Category: Oral History

Oral History Project For Family History Research

https://www.coloringdiary.com/While a diary is a useful tool for recording everyday events and coming appointments, it doesn’t always form a record of an important period in someone’s life or of important events. Sometimes, a different form of notes is required and this is where an oral history journal can be helpful.

Oral (spoken) history was the first kind of history – stories, memories and knowledge passed on from one person to another by word of mouth. It’s how myths have been passed down through the centuries, as well as knowledge about herbs, sources of water in the dry seasons and apprentices have learned from their elders. Even today, there are story tellers who entertain groups with old stories and one of the first ways that children learn is through stories and information from their parents or carers.

Many families have their stories, passed down through the generations but these have not always been kept or recorded for others to find out what happened or how people lived at a different time or how certain events had an impact on whole generations or locales.

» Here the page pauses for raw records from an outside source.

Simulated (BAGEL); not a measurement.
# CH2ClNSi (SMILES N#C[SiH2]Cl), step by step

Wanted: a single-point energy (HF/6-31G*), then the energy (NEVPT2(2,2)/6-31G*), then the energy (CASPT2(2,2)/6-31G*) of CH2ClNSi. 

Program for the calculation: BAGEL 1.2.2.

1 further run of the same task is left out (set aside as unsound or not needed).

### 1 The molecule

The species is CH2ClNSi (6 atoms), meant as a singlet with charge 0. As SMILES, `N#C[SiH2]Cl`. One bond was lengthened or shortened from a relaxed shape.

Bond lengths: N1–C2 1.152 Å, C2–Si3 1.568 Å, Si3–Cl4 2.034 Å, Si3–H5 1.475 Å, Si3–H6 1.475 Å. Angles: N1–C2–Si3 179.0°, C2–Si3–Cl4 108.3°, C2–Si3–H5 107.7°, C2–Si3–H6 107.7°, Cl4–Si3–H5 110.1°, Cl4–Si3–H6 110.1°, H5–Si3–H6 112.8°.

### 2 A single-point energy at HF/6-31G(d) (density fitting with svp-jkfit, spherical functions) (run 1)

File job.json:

Oral histories can change in the telling, over the years until the original story may not be recognisable. By writing down these stories, they can be preserved for future generations to understand what it was like to live through certain events or at certain times and what it was like for a person alive at that time. For instance, my mother in law used to talk about going to school in the 1920s and how each pupil had to take a piece of coal with them to warm the schoolroom in winter, how she would take off her shoes and hide them on the way to school, going in barefoot, retrieving them on the way home and how the children would dig up a carrot from a field to have something to eat. These stories are not written down anywhere yet (though they will be). Children may not always be receptive to tales told by their grandparents, yet in later years would love to hear about those everyday tales, possibly when it is too late.


Oral history and the written down versions are primary sources for studying history, yet listening to stories told by older generations is a fascinating way of finding out how people lived a generation or so ago and does not feel like learning a lesson.

Stories from eyewitnesses are used today in court proceedings and have been used for thousands of years as the basis for recording events from wars, volcanic explosions and political upheavals, for instance. These days, oral history is often produced from interviews with individuals, recorded on video or audio media and then often transcribed to produce books. This can be done professionally by trained interviewers using the latest equipment and transcribers working from the tapes produced. It does not have to be so involved if you want to produce a family or group history that will form an interesting record for later generations. For instance, my mother tells of a time as a child when an earthquake shook her house, bouncing her about on the sofa and china rattling and books falling. This may be everyday stuff for some people, but she lived in an area where earthquakes had only been read about.

Until recently, children in local schools were asked to talk to elderly relatives about their memories of World War II. There are fewer and fewer people with these personal memories now but earlier recordings are still available for later generations to listen to or read. Ann Frank’s diary is her story of living hidden in an attic during the later years of World War II. It is not the spoken word but was written directly by her during her time in hiding. Books written about people’s ordinary lives at the time that events happened include information that may have been common at that time but which can be forgotten as time passes and circumstances change. For instance, a story written about life during world War II included such everyday items as what the family had for tea. One day, it was a slice of apple pie. That was it.

A diary of everyday events is not the same as an oral history, though it is also a primary source of information. An oral history taken from someone will include a lot of their background information, such as their date of birth, parents, full name and may include only information on certain events, like a war or natural disaster, whereas a diary often keeps information on everyday life in a chronological order, whether big events, small events or no significant events happen.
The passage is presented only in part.